The tough schools and the rugged fieldwork were followed by intense exercises and then, finally, dangerous assignments in the real world. At no point did I ever consider that I was slowly turning into a killer, but I was.
The first ten years of my career passed in a blurry whirligig of action as I moved from hot spot to hot spot, never knowing where I would land next, totally focused and energized by the magnitude of the events that unfolded around me in jungles, cities, and sandy wastes from Europe to the Philippines to Panama.

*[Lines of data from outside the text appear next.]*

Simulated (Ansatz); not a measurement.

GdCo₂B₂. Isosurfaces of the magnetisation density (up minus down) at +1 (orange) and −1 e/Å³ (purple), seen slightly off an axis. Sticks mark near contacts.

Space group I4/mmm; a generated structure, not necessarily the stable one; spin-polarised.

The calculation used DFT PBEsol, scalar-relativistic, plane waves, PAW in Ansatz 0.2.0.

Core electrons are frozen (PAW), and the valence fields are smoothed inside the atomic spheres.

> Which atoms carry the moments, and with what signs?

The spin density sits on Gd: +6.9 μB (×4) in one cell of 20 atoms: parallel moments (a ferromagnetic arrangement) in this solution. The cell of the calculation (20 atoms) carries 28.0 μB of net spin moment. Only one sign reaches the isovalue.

It was if I had stepped right out of college and into a war movie that never ended. Not only was I good at what I did, but I was also single, which meant that I could move out at a moment’s notice and had the extra advantage of being relatively expendable. I thought I was perfectly content, running around looking for trouble, and had no desire to get married and settle down.
But shortly after I returned from Somalia and took up new duties at 29 Palms, California, things changed one night at a club in nearby San Bernadino, when I met Kim, a pretty, intelligent blonde from Long Island, New York. She was twenty-four years old and had taken an English degree from the State University of New York at Stony Brook and then joined the Air Force. She had two stripes and I had three, so we both had the enlisted person’s unorthodox view of officers and the world. The more we talked, the more we wanted to talk, and she didn’t even blink when she learned on that first night that I was a sniper.
Suddenly, something important was shoving my job out of the way. Could I have a real life, just like everybody else? She was based at March Air Force Base outside of San Bernardino, and I was soon driving down there a couple of times a week, then every weekend. Within only six months, we decided to get married, and we eloped on October 3, 1993. Only afterward did we venture back to Massachusetts and Long Island to meet the families and throw reception parties for our hometown friends.
Back in California, we settled down in San Bernardino for a few months, but Kim quickly became pregnant, so she quit the Air Force and we moved into base housing at 29 Palms. Our first child, Cassandra, was born in July 1994, a talkative little Irish girl with light red hair, and she immediately stole my heart. Soon we bought our own place, a nice house with a swimming pool in 29 Palms, located in a rare neighborhood inhabited by few, if any, other Marine families.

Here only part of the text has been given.